Investor concerns over US election surpass trade war fears

The world’s two economic heavyweights, United States and China, have been at loggerheads over trade since the early days of Donald Trump’s presidency.

The trade tantrum, which is simply a ‘battle of tariff’, took another dimension two weeks back when China lowered the value of its national currency, Yuan, to the lowest level since 2008, following fresh US tariff threat.

The events unfold very quickly, and one could get dizzy trying to keep up with the latest. However you can catch up on all that has happened in ten minutes.

Need to correct trade deficit

President Donald Trump of US, worrying about his country’s balance of trade deficit and in a bid to revitalize the US economy and bolster local producers, introduced tariffs on most of its trade partners.

Balance of trade (BOT) otherwise known as net exports is the difference between the monetary value of a country’s exports and imports. A country has a positive BOT when it exports outweighs imports, and vice versa.

Imposition of tariff elevates prices of foreign goods, making them less attractive.  This triggers consumers to switch to local products, and also help reduce cash going out of the economy in imports. This Trump is keen to achieve.

Tariff enforced 

China is US’s biggest trading partner, and the American nation has the largest trade deficit exposure to the Asian giant.

Right from his campaign days, Trump accused China of unfair trade practices and intellectual property theft.

His flight to presidency hinged on a vow to checkmate unfair practices by China, with threats to apply stringent tariffs.
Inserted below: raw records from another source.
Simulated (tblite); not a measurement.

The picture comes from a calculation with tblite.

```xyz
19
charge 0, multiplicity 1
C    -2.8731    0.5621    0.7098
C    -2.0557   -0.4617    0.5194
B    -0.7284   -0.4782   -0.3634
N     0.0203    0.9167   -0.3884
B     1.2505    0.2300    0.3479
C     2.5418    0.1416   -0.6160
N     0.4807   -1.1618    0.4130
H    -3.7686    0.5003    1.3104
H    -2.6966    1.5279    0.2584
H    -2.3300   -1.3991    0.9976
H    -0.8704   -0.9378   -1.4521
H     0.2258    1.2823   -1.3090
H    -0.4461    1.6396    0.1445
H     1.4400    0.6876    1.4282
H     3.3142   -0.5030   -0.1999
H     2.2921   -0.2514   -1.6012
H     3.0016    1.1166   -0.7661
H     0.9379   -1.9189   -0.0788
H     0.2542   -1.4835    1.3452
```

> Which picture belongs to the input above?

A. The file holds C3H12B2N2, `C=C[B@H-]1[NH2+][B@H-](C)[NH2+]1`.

Trump has so far, enforced tariffs on products manufactured abroad, affecting its trade partners such as Canada, Mexico and the European Union, with China getting the biggest blow.

The war began around early 2018 when US imposed tariffs on all goods from, and four months later, China responded with tariff of about 25 percent on US products.

Until May 10, 2019, China was paying 25 percent tariffs only on $50 billion worth of goods and a lower 10 percent on $200 billion worth of goods.

Both leaders agreed to return to the negotiating table after the Group of 20 leaders met at Osaka, Japan nearly two months back, but trade talks fell through without a truce.

More tariff in offing

The war grew from bad to worse as Trump threatened to impose a fresh 10 percent tariff on additional $300 billion worth of Chinese goods, effective September 1, unless China gives in to his request.

If the threat works out, almost all imports from China including smartphones, consumer goods and toys among others that were previously exempted, will be taxed.

China reacted by weakening its national currency, Yuan, to the lowest level since 2008, and directed public enterprises to halt purchase of US agricultural products, and promise to retaliate further if Trump’s effect his threat.

Global growth at risk

The crisis has been a nightmare to global growth, which has been sluggish and precarious. Seeing the dispute escalating, the International Monetary Fund (IMF) revised its forecast downwards to 3.2 percent and 3.5 percent in 2019 and 2020 respectively, according to figures in its latest outlook.

The trade war in addition to Brexit-related uncertainty, threatening global technology supply chains and rising geo-political tensions continues to put threat on global economy.

Hot money dash out of emerging markets

Emerging markets (EMs) are not spared from the backlash of trade dispute as foreign portfolio investors pulled out capital worth $6.8 billion from EM between in the first six days of August, according to figures from Institute of International Finance.

A quarter cut in Fed’s benchmark index failed to trigger investor appetite for EM assets, as trade crises outweighed the dovish tilt of the US apex bank.

EM stocks and bonds have a taken beaten. A gauge of EM equities, MSCI EM index, have been on losing spree since July 24, trading below the 1, 000 index points.

Bond flows have weakened albeit as slower pace than equities, with Africa’s most developed country, South Africa leading the pack of net outflows with over $600 million last week.

 Worry, more worry for Nigerian economy Oil prices, Nigeria’s major source of foreign exchange, have come under pressure following the trade crises, which seem to be transiting into a currency war.

Brent per barrel is trading below Nigeria’s benchmark price of $60, thereby raising concerns about the country’s ability to meet its N3.73 trillion oil revenue target to fund budget.

Analysts say if prices continue to trend downwards, the impact goes beyond lower oil proceeds, but could squeeze the country’s external position, weaken the naira and propel foreign portfolio investors to move their funds offshore.

The domestic currency is already feeling the pangs, trading at N363 per dollar on the Investor & Exporter (I&E) window, down from N360 sustained since the year started.

Stocks bleed, Yields under pressure

Renewed trade war mean more owes to Naira stocks that have lost some 13 percent year long. Rout on the Nigerian exchange might persist until the fiscal authorities come up with bold policy pronouncement to revive market.

The Federal Government bond market is trading on a relatively calm level, with bond yields on Nigeria’s 10-year tenor flat at 13.69 percent on Thursday.

However, if the trade war lingers and oil price remains weaker, appetite of foreign investors for naira debt may wane.

This may fuel selling interest on the notion that Nigeria might not be able to meet obligations, which could push bond prices lower and yields higher.

However, analysts at Zedcrest Capital, in a note to investors, said yields will remain pressured in near term, on weaker oil prices and renewed Open Market Operations (OMO) by the CBN.